Learning Theory
Assumption
- data in training set and test set are from the same distribution
- all samples are sampled independently
- Learning Algorithm is deterministic function, while output parameter is a random variable(sampling distribution), but there is a "true parameter" that is fixed but unknown, and we wish to get close.
Parameter view of fitting degree
- bias is how far the estimated parameter is to the true parameter
- variance is how stable and similar when repeating the learning process
- actually first moment and second moment property
we wish when we increase the number of samples, variance tends to be 0. And if \(\theta \rightarrow \theta^{*}\),this model can be called unbiased estimator.
-
g: best possible hypothesis
-
\(h^{*}\): best in class \(\mathcal{H}\)
-
\(h\): learn from finite data
-
empirical risk
- \(\hat{\varepsilon}(h)=\frac{1}{m} \sum_{i=1}^{m} 1\left\{h\left(x^{(i)}\right) \neq y^{(i)}\right\}\)
- wrong classification rate in the training set
-
generalization error
- $\varepsilon(h)=P_{(x, y) \sim \mathcal{D}}(h(x) \neq y) $
- probability of making a mistake on a new example
-
Bayes error \(\varepsilon(g)\): irreducible mistake rate
-
Approximation error \(\varepsilon(h^{*}) - \varepsilon(g)\)
- attribution of the class
-
Estimation error \(\varepsilon(\hat{h}) - \varepsilon(h^{*})\)
-
generalization error
- = irreducible error + Approximation error + Estimation error
- = irreducible error + bias + variance
Fight variance
- increase the number of samples
- regularization(may cause bias but can reduce variance significantly)
Fight high Bias
- make class \(\mathcal{H}\) bigger
- reduce bias, increase variance
- opposite to regularization
ERM: Empirical Risk Minimizer
-
\(\hat{h}=\arg \min _{h \in \mathcal{H}} \hat{\varepsilon}(h)\)
-
Uniform convergence
- \(\hat{\varepsilon}(h)\) vs \(\varepsilon(h)\) : relationship between empirical risk and generalization erro
- \(\varepsilon(h)\) vs \(\varepsilon(h^{*})\) : how to measure the distance between our result and the best result in this class
- tools
- Union bound
- Hoeffding's Inequality
- \(P(|\phi-\hat{\phi}|>\gamma) \leq 2 \exp \left(-2 \gamma^{2} m\right)\)

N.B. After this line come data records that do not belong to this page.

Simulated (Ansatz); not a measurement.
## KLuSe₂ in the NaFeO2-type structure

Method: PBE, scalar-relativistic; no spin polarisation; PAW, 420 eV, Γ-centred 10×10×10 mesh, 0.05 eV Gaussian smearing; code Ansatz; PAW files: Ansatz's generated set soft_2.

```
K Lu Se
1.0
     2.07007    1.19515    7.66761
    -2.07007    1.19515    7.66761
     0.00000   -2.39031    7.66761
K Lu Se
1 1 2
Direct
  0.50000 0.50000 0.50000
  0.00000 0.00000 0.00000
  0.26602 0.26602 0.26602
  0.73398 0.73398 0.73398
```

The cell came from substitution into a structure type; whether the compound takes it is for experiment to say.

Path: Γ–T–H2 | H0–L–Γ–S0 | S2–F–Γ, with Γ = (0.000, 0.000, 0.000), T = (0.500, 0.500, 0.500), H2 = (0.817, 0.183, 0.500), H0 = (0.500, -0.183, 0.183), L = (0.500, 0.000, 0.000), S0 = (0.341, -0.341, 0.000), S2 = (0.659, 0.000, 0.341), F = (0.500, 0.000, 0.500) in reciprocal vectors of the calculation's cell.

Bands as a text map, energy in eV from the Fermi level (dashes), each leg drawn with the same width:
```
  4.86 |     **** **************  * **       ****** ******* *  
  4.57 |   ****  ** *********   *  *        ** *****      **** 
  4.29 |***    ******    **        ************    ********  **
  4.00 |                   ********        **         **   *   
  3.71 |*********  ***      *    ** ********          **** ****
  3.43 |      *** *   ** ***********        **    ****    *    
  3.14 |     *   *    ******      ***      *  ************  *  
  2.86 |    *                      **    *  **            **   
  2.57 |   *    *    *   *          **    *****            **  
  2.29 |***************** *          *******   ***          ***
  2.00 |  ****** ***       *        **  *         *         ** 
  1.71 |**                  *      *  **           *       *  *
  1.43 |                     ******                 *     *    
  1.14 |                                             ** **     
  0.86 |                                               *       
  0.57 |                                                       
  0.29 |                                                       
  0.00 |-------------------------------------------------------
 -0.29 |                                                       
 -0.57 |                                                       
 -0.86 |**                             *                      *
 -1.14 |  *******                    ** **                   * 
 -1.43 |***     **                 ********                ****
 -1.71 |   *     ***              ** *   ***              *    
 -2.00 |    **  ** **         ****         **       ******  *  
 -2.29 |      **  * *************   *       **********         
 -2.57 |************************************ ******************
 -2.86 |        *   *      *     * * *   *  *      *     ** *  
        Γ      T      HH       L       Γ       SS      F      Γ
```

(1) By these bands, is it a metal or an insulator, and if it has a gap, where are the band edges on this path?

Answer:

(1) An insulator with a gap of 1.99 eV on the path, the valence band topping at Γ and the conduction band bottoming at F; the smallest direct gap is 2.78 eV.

- Hoeffding's Inequality is used to restrict the problem 1 for a certain hypothesis, applying this and union bound to all hypothesis is called uniform convergence
Finite hypothesis class
-
Assume that \(|\mathcal{H}| = k\)
-
\(\begin{aligned} P\left(\exists h \in \mathcal{H} \cdot\left|\varepsilon\left(h_{i}\right)-\hat{\varepsilon}\left(h_{i}\right)\right|>\gamma\right) &=P\left(A_{1} \cup \cdots \cup A_{k}\right) \\ & \leq \sum_{i=1}^{k} P\left(A_{i}\right) \\ & \leq \sum_{i=1}^{k} 2 \exp \left(-2 \gamma^{2} m\right) \\ &=2 k \exp \left(-2 \gamma^{2} m\right) \end{aligned}\)
-
\(m\) stands for the size of the dataset, set the right side as \(\delta\), which stands for the probability of making a mistake greater than \(\gamma\) , we can solve one of the three with others fixed. e.g. \(m \geq \frac{1}{2 \gamma^{2}} \log \frac{2 k}{\delta}\)
-
compare our performance to that of \(h^{*}\):
- \(\begin{aligned} \varepsilon(\hat{h}) & \leq \hat{\varepsilon}(\hat{h})+\gamma \\ & \leq \hat{\varepsilon}\left(h^{*}\right)+\gamma \\ & \leq \varepsilon\left(h^{*}\right)+2 \gamma \end{aligned}\)
- \(\varepsilon(\hat{h}) \leq\left(\min _{h \in \mathcal{H}} \varepsilon(h)\right)+2 \sqrt{\frac{1}{2 m} \log \frac{2 k}{\delta}}\)
-
for infinite dimension, use VC dimension, and get a similar result:
- \(\varepsilon(\hat{h}) \leq \varepsilon\left(h^{*}\right)+O\left(\sqrt{\frac{d}{m} \log \frac{m}{d}+\frac{1}{m} \log \frac{1}{\delta}}\right)\)